Containerd maintainers soon followed Google recommendations and updated seccomp profile to disallow io_uring calls [2].

io_uring was called out specifically for exposing increased attack surface by kernel security team as well long before G report was released [3].

Seems like less of a rust issue and more of a bug(s) in io_uring? I suppose user space apps can provide bandaid fix but ultimately needs to be handled at kernel.

[1] https://security.googleblog.com/2023/06/learnings-from-kctf-...

[2] https://github.com/containerd/containerd/pull/9320

[3] https://lwn.net/Articles/902466/



> Seems like less of a rust issue and more of a bug(s) in io_uring?
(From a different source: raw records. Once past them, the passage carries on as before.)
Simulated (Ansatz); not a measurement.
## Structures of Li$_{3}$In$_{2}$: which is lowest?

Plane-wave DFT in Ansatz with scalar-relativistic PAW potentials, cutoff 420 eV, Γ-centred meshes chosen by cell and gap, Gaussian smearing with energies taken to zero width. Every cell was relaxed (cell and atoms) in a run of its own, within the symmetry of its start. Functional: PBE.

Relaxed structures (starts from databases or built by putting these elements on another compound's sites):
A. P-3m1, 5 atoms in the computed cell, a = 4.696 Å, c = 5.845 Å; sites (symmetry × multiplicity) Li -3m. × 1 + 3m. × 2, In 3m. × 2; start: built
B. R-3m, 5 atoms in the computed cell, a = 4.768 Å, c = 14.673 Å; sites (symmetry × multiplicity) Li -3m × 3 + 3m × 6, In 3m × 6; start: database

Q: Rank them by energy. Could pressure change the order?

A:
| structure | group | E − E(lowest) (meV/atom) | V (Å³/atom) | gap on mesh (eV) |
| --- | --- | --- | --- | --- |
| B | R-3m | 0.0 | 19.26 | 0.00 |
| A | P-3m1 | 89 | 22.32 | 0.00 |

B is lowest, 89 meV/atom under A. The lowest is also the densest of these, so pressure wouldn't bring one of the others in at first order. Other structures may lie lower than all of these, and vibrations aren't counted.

I'm working with io_uring currently and have to disagree hard on that one; io_uring definitely has issues, but the one here is that it's being used incorrectly, not something wrong with io_uring itself.

The io_uring issues overall also disaggregate in mostly 2 overall categories:

- lack of visibility into io_uring operations since they are no longer syscalls. This is an issue of adding e.g. seccomp and ptrace equivalents into io_uring. It's not something I'd even call a vulnerability, more of a missing feature.

- implementation correctness and concurrency issues due to its asynchronicity. It's just hard to do this correctly and bugs are being found and fixed. Some are security vulnerabilities. I'd call this a question of time for it to get stable and ready but I have no reason to believe this won't happen.


> but the one here is that it's being used incorrectly

Being ALLOWED to be used badly, is the major cause of unsafety.

And consider that all the reports you reply to are by serious teams. NOT EVEN THEM succeed.

That is the #1 definition of

> something wrong with io_uring itself


Strongly disagree. At the level of io_uring (syscalls/syscall orchestration), it is expected that available tools are prone to mis-use, and that libraries/higher layers will provide abstractions around them to mitigate that risk.

This isn't like the Rust-vs-C argument, where the claim is that you should prefer the option of two equivalently-capable solutions in a space that doesn't allow mis-use.

This is more like assembly language, or the fact that memory inside kernel rings is flat and vulnerable: those are low-level tools to facilitate low-level goals with a high risk of mis-use, and the appropriate mitigation for that risk is to build higher-level tools that intercept/prevent that mis-use.


Full ACK.

To bring it back to the FD leak in the original post: the kernel won't stop you from forgetting to call close() either, io_uring or no.


> Being ALLOWED to be used badly

I don't see how you stop devs from using a system call or similar incorrectly. In this case the result is an FD leak, which is no more than a DoS, and easy to chase and fix [unless the library in question is designed in such a way that the problem is unfixable, in which case abandon that library].


Those are separate issues. The blog post is about using it properly in userspace, google's concerns are about kernel security bugs.


Reminds me of that panic over Linux namespaces because they kept surfacing vulnerabilities in existing software that used to run as root.

It's such a shame. The io_uring interface is one of the coolest features of the kernel. It's essentially an asynchronous system call interface. A sane asynchronous I/O interface that finally did it right after many tries. Sucks to see it just get blocked everywhere because of vulnerabilities. I hope whatever problems it has get fixed because I want to write software that uses io_uring and I absolutely want to run said software on my phone with Termux.


That is all well and true, and the vulnerabilities are getting fixed, but that is off-topic to the posted article.

The article is more about the Rust io_uring async implementation breaking assumption that Rust's async makes, in that a Future can only get modified when it's poll()-ed.

I'm guessing that assumption came from an expectation that all async runtimes live in userland, and this newfangled kernel-backed runtime does things on its own inside the kernel, thus breaking the original assumption.


The problem has been known from the beginning, because async I/O on Windows has the same issues as io_uring.

Rust went with poll-based API and synchronous cancellation design anyway, because that fits ownership and borrowing.

Making async cancellation work safely even in presence of memory leaks (destructors don't always run) and panics remains an unsolved design problem.


I mean, it’s only a problem if your design is based on the Future having exclusive ownership of its read buffer, but io\_uring assumes a kind of shared ownership. The “obvious” solution is to encode that ownership model in the design, which implies some kind of cancellation mechanism. C and C++ programs have to do that too.